No, just for doing such a lousy job.
Where in God's name was your Greek/English or Greek/German or Greek/anything translation for all those and these years?
Why would Greeks make translations for others?
And now today the Greek Orthodox Church has abandoned that very Greek Text that they gave to the West and that was read in all their Greek lectionaries in all their Greek churches for all those centuries
What a crock! What went into Textus Receptus were two 12th century unreliable Byzantine text-type copies of clopies of copies. only an idiot can consider that reliable. besides, Erasmus used the unreliable Vulgate for those parts of the Bible he couldn't find in Greek. And in one instance he even retro-translated a whole section from Vuglate Latin into his (lousy) Greek and passed it on as the "ancient" Received Text!

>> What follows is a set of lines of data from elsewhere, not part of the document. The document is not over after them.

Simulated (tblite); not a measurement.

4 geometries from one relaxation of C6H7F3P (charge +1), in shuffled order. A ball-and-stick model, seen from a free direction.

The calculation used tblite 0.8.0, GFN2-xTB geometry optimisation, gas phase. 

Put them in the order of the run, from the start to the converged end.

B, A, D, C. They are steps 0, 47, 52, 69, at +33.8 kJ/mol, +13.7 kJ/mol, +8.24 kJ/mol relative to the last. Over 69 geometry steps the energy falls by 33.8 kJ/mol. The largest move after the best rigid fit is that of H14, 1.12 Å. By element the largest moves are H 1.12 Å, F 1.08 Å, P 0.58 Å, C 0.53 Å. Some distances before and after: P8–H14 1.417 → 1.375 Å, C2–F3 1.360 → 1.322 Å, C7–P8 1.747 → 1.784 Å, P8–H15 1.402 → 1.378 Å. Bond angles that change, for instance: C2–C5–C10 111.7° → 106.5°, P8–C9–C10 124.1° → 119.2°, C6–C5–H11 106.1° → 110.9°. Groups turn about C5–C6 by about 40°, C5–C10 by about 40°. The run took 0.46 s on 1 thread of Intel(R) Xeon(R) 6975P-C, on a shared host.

the two most corrupt manuscripts in history -- Vaticanus B and Sinaiticus
The Greek Orthodox Church uses Codex Alexandrinus, which is the same text trecived by Erasmus and which is a lot more corrupt than the older 4th century Codices Vaticanus and Sinaitcus, the least "polished" and altered and the oldest, of all other manuscripts. In fact the Received Text are copies of the 12th century copies of the highly "harmonzied" and choregraphed end of 5th century C. Alexandrinus, which has been throughly "Christianized."
What exactly is "corrupt" about the oldest Bibles that's not found in those produced on later versions of "received text?" The whole Bible is one big human corruptionadditins, delitions, word swapapings, erasures, changes, scribal errors, you name it.
We are not even close to anything that resembles a "received text," and the Erasmus's book by that name and its KJV deirvative are about as far out on the periphery as it gets.
The Christian world has appreciated the "lousy" job that they did for the last 400 years than the job that the Greeks didn't do at all ---
What a crock! What went into Textus Receptus were two 12th century unreliable Byzantine text-type copies of clopies of copies, only an idiot can consider that reliable.
He lived by that ancient code: "Beware of Greeks bearing gifts"????
He received a lot of manuscripts from the Greeks but chose only the two most reliable and representative.
besides, Erasmus used the unreliable Vulgate for those parts of the Bible he couldn't find in Greek.
Oh no -- don't tell us that the Greeks actually left words out of their own manuscrripts. God Forbid. Thank God that the Latin retained them.
And in one instance he even retro-translated a whole section from Vuglate Latin into his (lousy) Greek and passed it on as the "ancient" Received Text!
And since he knew Greek and Latin so well, he probably fixed the text for you guys --
Why would Greeks make translations for others?
Why indeed??? They may know Greek, but they sure don't know English. So why are you complaining about an English translation????
The Greek Orthodox Church uses Codex Alexandrinus, which is the same text trecived by Erasmus and which is a lot more corrupt than the older 4th century Codices Vaticanus and Sinaitcus, the least "polished" and altered and the oldest, of all other manuscripts. In fact the Received Text are copies of the 12th century copies of the highly "harmonzied" and choregraphed end of 5th century C. Alexandrinus, which has been throughly "Christianized."
Codex Alexandrinus is a hybrid -- Siniaticus/Vaticanus B [Origen's Hexapla] for the OT, Sinaiticus/Vaticanus B for the Epistles and Acts, but the same as Erasmus' Received Greek Text in the Gospels. And even with that you are not happy!!!!
LOL! "Least altered???"
I guess that might be true. Who needs to "alter" a forgery?
Amazing, isn't it, to think there are some people who actually believe some questionable fragments (still in good shape and thus obviously not widely used or accepted) were "discovered" only a few hundred years ago, and were judged as authentic by the RCC, when they are actually just more intrigue and diversion from Rome.
The Vaticanus and Sinaitcus disagree with each other over 3,000 in the Gospels alone, while all manuscripts of the Textus Receptus agree with each other over 95%!
From the following excellent site...
The Vaticanus was found... in 1481 in the Vatican library in Rome, where it is currently held..." ""The Sinaiticus is a manuscript that was found in 1844 in a trash pile in St.Catherine's Monastery near Mt. Sinai, by a man named Mr Tischendorf. It contains nearly all of the New Testament plus it adds the 'Shepherd of Hermes' and the 'Epistle of Barnabas' to the New Testament...
And where no man can view the "original," but only "copies" of it distributed by Rome.
You can fool some people some of the time...
A fact Rome has counted on for quite a while.